The title itself is pure Herzog: 'The Great Ecstasy of Woodcarver Steiner'. Kind of makes it sound like a documentary about woodwork, doesn't it? You'd be forgiven for thinking that the "great ecstasy" of the title referred to a particularly well-honed chisel or a piece of the finest mahogany. Nothing of the kind; the great ecstasy of our titular woodcarver is, in fact, ski-jumping. Which is mentioned absolutely nowhere in the title. Carving, which is, features in exactly one (very short) scene, just after the opening credits, and is never referenced again.
Like I said, pure Herzog.
'The Great Ecstasy of Woodcarver Steiner' documents Walter Steiner's participation in ski-jumping championships in 1973 and 1974, in which he outclasses all and sundry. And not by hair's-breadth distances, either. In his most spectacular jump, Steiner covers 179 metres at a speed of 140mph, 10 metres in excess of the previous best. His landing is awkward, however, and he falls and goes tumbling. Helped up, Steiner seems self-conscious in the presence of the cameras and hurries away, weaving unsteadily. There is some speculation as to whether this is the end of his career as a ski-jumper. However, he proves the doomsayers wrong and completes another jump the same day. In this emotional and gripping sequence, Herzog captures the athlete's moment of crisis. He also captures his passion, his introspection and his quiet humanity.

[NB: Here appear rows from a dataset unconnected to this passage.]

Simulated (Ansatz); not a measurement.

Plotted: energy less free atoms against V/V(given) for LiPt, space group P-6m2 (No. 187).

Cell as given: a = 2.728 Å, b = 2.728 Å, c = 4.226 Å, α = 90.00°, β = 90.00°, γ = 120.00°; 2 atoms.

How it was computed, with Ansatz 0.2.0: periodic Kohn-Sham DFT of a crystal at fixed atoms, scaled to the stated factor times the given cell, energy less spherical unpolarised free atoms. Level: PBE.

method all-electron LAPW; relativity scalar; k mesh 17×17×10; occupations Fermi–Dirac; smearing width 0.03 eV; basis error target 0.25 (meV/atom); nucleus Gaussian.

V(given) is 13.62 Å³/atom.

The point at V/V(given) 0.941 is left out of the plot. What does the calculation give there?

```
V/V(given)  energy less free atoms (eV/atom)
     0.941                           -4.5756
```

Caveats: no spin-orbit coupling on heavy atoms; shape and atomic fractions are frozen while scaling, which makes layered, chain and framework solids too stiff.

More so, perhaps, than any other subject, films about sport - documentary or otherwise - depend to a degree greater than their actual quality or success as examples of film-making upon the audience's interest in the sport in question. Herzog is deeply passionate about ski-jumping ("I literally grew up on skis," he recounts in 'Herzog on Herzog'). Me, I've always been more interested in movies and music and literature than sport; short of occasionally watching the snooker, I'm not a sports fan at all. I had no knowledge of or interest in ski-jumping before I saw 'The Great Ecstasy of Woodcarver Steiner'. And yet I find it compelling; fascinating.
This is due entirely to Herzog's decision to film the jumps at speeds of between four and five hundred frames per second (as opposed to the normal speed twenty-four frames per second). The resulting footage is slo-mo to the extreme. A jump of just seconds' duration, Steiner's momentum almost a blur, is replayed as a heart-stopping, awe-inspiring, visually poetic journey of a minute or more. 'The Great Ecstasy of Woodcarver Steiner' is full of these kind of shots, Steiner seeming to hang in the air, body inclined so far forward as to be almost parallel with his skis, trees and the snow-carpeted landscape drifting beneath him, the sky his witness.
This is not the documentary form as an exercise in realism. There is nothing of Cinéma Vérité here. Instead, 'The Great Ecstasy of Woodcarver Steiner' is arguably the first instance of Herzog the documentarist striving for what he would later describe as "ecstatic truth". The sight of Steiner flying through the air in poetic and ethereal slo-mo is blatantly not realistic - speed is critical to momentum and distance covered and therefore a critical part of ski-jumping - but the grace of the man in flight, the emphasis on the magnitude of the jump itself, the look on his face (the great ecstasy of the title): this is the truth Herzog seeks. And finds.